Monday, June 6, 2011

Review: Last Dragon by J.M. McDermott

Last Dragon, the debut novel from J.M. McDermott, is a visceral, magical, and at times indefinable, experience.
At first glance, the “plot” (in quotes because the story is only marginally concerned with it) is simple enough: Zhan, a warrior-in-training from the north land of Alameda, discovers that her grandfather has savagely murdered her entire family, excluding her Uncle Seth, a shaman; Zhan journeys south with Seth to bring her grandfather to justice. However, Last Dragon’s nonlinear structure—relying on the beauty of a mosaic, a constant folding in on itself—and Zhan’s unreliable narrating create tension making an otherwise formulaic fantasy story sizzle.
The story is recounted through a series of vignettes written by an imprisoned Zhan, as morbid love letters to Esumi, her former lover. How and why Zhan is imprisoned is important and the revelation unexpected; however, what’s strange about it is the incident that led to her imprisonment takes place outside the events contained in Last Dragon. Regardless, the animosity toward and—contradictory—pleading for Esumi to respond to her letters adds complexity to Zhan’s character early on: “Esumi, you have promised me forever, too. Where are you now? You choose an empire over your own heart. This pain I endure every day, where you are missing, is more painful than any cough.” And later: “Should I tell you anything? You who does not write to me. You do not speak to me. You whom I love. You, my love.”

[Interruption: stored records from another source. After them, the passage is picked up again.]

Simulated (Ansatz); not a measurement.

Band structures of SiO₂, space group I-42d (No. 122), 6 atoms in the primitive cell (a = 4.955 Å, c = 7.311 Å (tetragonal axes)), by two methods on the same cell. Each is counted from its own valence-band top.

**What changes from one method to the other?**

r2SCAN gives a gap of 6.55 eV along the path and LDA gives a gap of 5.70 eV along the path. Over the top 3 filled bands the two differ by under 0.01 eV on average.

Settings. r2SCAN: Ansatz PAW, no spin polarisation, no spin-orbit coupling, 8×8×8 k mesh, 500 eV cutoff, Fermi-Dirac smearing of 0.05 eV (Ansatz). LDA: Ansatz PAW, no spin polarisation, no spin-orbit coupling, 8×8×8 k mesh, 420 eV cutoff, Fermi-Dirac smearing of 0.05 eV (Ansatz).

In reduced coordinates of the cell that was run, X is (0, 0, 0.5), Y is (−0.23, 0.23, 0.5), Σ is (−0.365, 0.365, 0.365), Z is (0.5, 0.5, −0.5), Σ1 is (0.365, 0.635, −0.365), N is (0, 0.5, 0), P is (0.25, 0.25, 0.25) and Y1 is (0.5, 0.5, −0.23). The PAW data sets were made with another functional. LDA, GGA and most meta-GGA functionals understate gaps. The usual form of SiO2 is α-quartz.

There are several beginnings to Last Dragon, but McDermott has chosen to begin with Zhan in the southern city of Proliux, already having been separated from Seth. Zhan lives on the streets, searching in vain for her grandfather. Here, she meets Adel—a well-connected woman with a dubious past, who was once a paladin of the last dragons. Sympathetic to the young Zhan’s cause, Adel agrees to help her find her uncle and grandfather.
The story then folds back on itself, beginning again with Zhan and Seth as they travel south through the forests and hard lands of Alameda. Eventually, they find passage on a ship heading south to Proliux. Because Zhan was training to become one of the warrior-women of her people, she must rely on Seth’s recollections of how her grandfather had murdered her village. But Seth is a moody shaman and mostly silent on the matter, instead keeping to himself. Indeed, as they reach their destination, Seth intentionally loses Zhan in the crowded docks. With Adel’s help, however, Zhan eventually finds Seth living with Staf Sru Korinyes the gypsy.
It is rumored that Zhan’s grandfather may live under the protection of a Proconsul, one of the city’s leaders. Adel, having once been married to such a Proconsul, is able to get Zhan and Seth an appointment, to see that justice is done. Korinyes, a suspicious woman by nature, believes Adel may have other motives in play here. Regardless, Zhan seems to trust the paladin implicitly. However, Korinyes’s suspicions are not far off.
The Proconsuls have hired mercenaries to invade northern Alameda and conquer it for Proliux. Knowing this, Zhan and her small troupe journey north, managing to stay one step ahead of the encroaching armies, hoping to make contact with Prince Tsuin, the one who might be able to stave off invasion. If there is a flaw in this tale, it’s here: the motivations behind conquering a cold, hard land are never satisfactorily explained, except that conquering lands is what empires do.
Along the way, in the frozen north, Adel relates to Zhan the last moments of the last dragon: “His wings were cobwebbed with war wounds, and I don’t think he could fly anymore.” She also tells Zhan that “dragons live a long time because when they eat a person they acquire the life of the person. They never eat evil, or feebleminded things.” This conversation between Adel and Zhan is crucial to the story because it also asks the question: who is the dragon and who is the ant? Who eats whom?
Last Dragon moves around and beyond and around Zhan’s encounter with her grandfather. This, like the conversation about dragons, is a heavy experience, and one that shapes Zhan thereafter. Yet, the telling of it is difficult. As she explains, “My fingers are like spiders drifting over memories in my webbed brain. The husks of the dead gaze up at me, and my teeth sink in and I speak their ghosts. But it’s all mixed up in my head.” As two or three plot threads knot together, a new thread (or two) unravels. This process of knotting and unraveling is continuous throughout Last Dragon, so much so that even the end of the story is also a beginning.
In other words, Last Dragon requires a healthy amount of focus from the reader. This is not something that should deter; rather, a concentrated reading rewards the reader with deeper insights into Zhan’s motivations as her world changes around her. Make no mistake: McDermott’s gorgeously poetic prose is most certainly compelling, though some might deem this a “difficult” novel. The only thing difficult about it is that every sentence, every word, carries weight. Though it may, in some instances, rely on fantasy tropes (read: dragons and magic and smelly cities and epic quests), this cannot be stressed enough: Last Dragon is foremost a reading experience and, if engaged with appropriately, an entertaining one too. Recommended.